Show all filings for ENTERPRISE ACQUISITION CORP. | Request a Trial to NEW EDGAR Online Pro

Form 8-K for ENTERPRISE ACQUISITION CORP.


2-Nov-2009

Entry into a Material Definitive Agreement, Other Events


ITEM 1.01 - ENTRY INTO MATERIAL DEFINITIVE AGREEMENT

Forward Contracts

On October 28, 2009, Enterprise Acquisition Corp. (the "Company" or "Enterprise") entered into a Stock Purchase Agreement with Credit Suisse Securities (USA), LLC ("Credit Suisse "), pursuant to which Credit Suisse will sell to Enterprise a total of 1,363,500 shares of the Company's common stock issued in its initial public offering ("Public Shares") at a price per share of $9.98, subject to adjustment. On October 30, 2009, Enterprise entered into a Stock Purchase Agreement with Citigroup Global Markets Inc. ("Citigroup"), pursuant to which Citigroup will sell to Enterprise a total of 350,000 Public Shares at a price per share of $9.98, subject to adjustment. On October 30, 2009, Enterprise entered into a Stock Purchase Agreement with Del Mar Master Fund, Ltd ("Del Mar"), pursuant to which Del Mar will sell to Enterprise a total of 1,384,000 Public Shares at a price per share of $9.98, subject to adjustment.

The purchases for each Stock Purchase Agreement will take place concurrently with or following the closing of the merger with ARMOUR Residential REIT, Inc. ("ARMOUR") and the purchases will be paid for with funds that will be released from the Company's trust account upon consummation of the merger. Pursuant to each Stock Purchase Agreement, Credit Suisse, Citigroup and Del Mar have each agreed to have their Public Shares voted in favor of each of the stockholder proposals set forth in the Company's definitive proxy statement/prospectus, dated October 13, 2009, filed with the Securities and Exchange Commission on October 14, 2009.

Such purchases, if made, would increase the likelihood that holders of a majority of the shares of the Company's common stock will vote in favor of the merger and that holders of less than 30% of Public Shares (or 50% of the Public Shares, if the proposal to increase the conversion threshold is approved at the special meeting) vote against the merger and seek conversion of their Public Shares into cash in accordance with the Company's amended and restated certificate of incorporation.

The foregoing description of each Stock Purchase Agreement with Credit Suisse, Citigroup and Del Mar are qualified in their entirety by the copy of such agreements filed as Exhibits 10.1, 10.2 and 10.3 respectively, to this report, which is incorporated herein by this reference.
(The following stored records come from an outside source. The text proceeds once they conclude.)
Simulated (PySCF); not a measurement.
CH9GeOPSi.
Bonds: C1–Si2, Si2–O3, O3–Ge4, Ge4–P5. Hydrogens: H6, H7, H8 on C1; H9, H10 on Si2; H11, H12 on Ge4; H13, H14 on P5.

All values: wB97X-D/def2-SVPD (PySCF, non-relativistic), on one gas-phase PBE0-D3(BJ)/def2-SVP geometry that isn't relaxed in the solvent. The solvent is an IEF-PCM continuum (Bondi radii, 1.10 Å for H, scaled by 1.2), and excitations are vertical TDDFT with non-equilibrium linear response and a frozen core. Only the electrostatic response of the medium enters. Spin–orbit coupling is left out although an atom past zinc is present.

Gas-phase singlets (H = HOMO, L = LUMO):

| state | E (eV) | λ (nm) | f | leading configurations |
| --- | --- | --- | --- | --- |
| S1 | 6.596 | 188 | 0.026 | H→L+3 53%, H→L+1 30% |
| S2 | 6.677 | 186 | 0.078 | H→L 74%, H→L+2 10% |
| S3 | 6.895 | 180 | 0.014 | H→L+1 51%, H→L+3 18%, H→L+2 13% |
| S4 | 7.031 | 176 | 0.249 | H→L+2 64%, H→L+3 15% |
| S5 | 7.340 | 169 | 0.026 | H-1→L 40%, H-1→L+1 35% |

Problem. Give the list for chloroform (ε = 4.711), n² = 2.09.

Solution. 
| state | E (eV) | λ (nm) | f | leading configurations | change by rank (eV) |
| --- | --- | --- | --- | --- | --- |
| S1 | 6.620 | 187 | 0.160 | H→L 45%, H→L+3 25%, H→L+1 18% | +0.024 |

First Amendment to the Merger Agreement

On November 2, 2009, Enterprise, ARMOUR and ARMOUR Merger Sub Corp., a Delaware corporation and a wholly-owned subsidiary of ARMOUR ("Merger Sub Corp."), entered into the First Amendment to the Agreement and Plan of Merger (the "First Amendment"). The First Amendment amends the Agreement and Plan of Merger, dated as of July 29, 2009, among Enterprise, ARMOUR and Merger Sub Corp. (the "Merger Agreement") to delete Section 7.1(h) of the Merger Agreement in its entirety, which required, as a condition to the consummation of the Merger, Enterprise to have at least $100,000,000 in its trust account at the effective time of closing after taking into account payment of certain expenses. The First Amendment is attached as Exhibit 10.3 to this Current Report on Form 8-K, and is incorporated herein by reference.



ITEM 8.01 - OTHER EVENTS

On November 2, 2009, Enterprise issued a press release announcing that it has filed a supplement to its definitive proxy materials relating to the merger with ARMOUR. The press release is attached as Exhibit 99.1 to this Current Report on Form 8-K, and is incorporated herein by reference.

Additional Information and Where to Find It

This communication is being made in respect of the proposed business combination involving Enterprise and ARMOUR. In connection with the proposed transaction, ARMOUR filed Amendment No. 4 to the Registration Statement on Form S-4 with the SEC on October 13, 2009, and the definitive Proxy Statement/Prospectus for Enterprise was mailed to stockholders and warrantholders of Enterprise on October 14, 2009. INVESTORS AND SECURITY HOLDERS OF ENTERPRISE ARE URGED TO READ THE DEFINITIVE PROXY STATEMENT/PROSPECTUS AND OTHER DOCUMENTS FILED WITH THE SEC CAREFULLY IN THEIR ENTIRETY BECAUSE THEY CONTAIN IMPORTANT INFORMATION ABOUT THE PROPOSED TRANSACTION. Investors and security holders will be able to obtain free copies of the definitive Proxy Statement/Prospectus and other documents filed with the SEC by Enterprise and ARMOUR through the website maintained by the SEC at www.sec.gov. Free copies of the definitive Proxy Statement/Prospectus and other documents filed with the SEC can also be obtained by directing a request to Enterprise Acquisition Corp., 6800 Broken Sound Parkway, Boca Raton, Florida 33487 Attention: Investor Relations.


Participants in Solicitation

Enterprise and ARMOUR and their respective directors and executive officers and other persons may be deemed to be participants in the solicitation of proxies in respect of the proposed transaction. Information regarding Enterprise's directors and executive officers is available in its Annual Report on Form 10-K for the year ended December 31, 2008, which was filed with the SEC on March 16, 2009, and information regarding ARMOUR's directors and executive officers is available in the definitive Proxy Statement/Prospectus filed with the SEC on October 14, 2009 by Enterprise and ARMOUR. Other information regarding the participants in the proxy solicitation and a description of their direct and indirect interests, by security holdings or otherwise, is contained in the definitive Proxy Statement/Prospectus and other relevant materials filed with the SEC.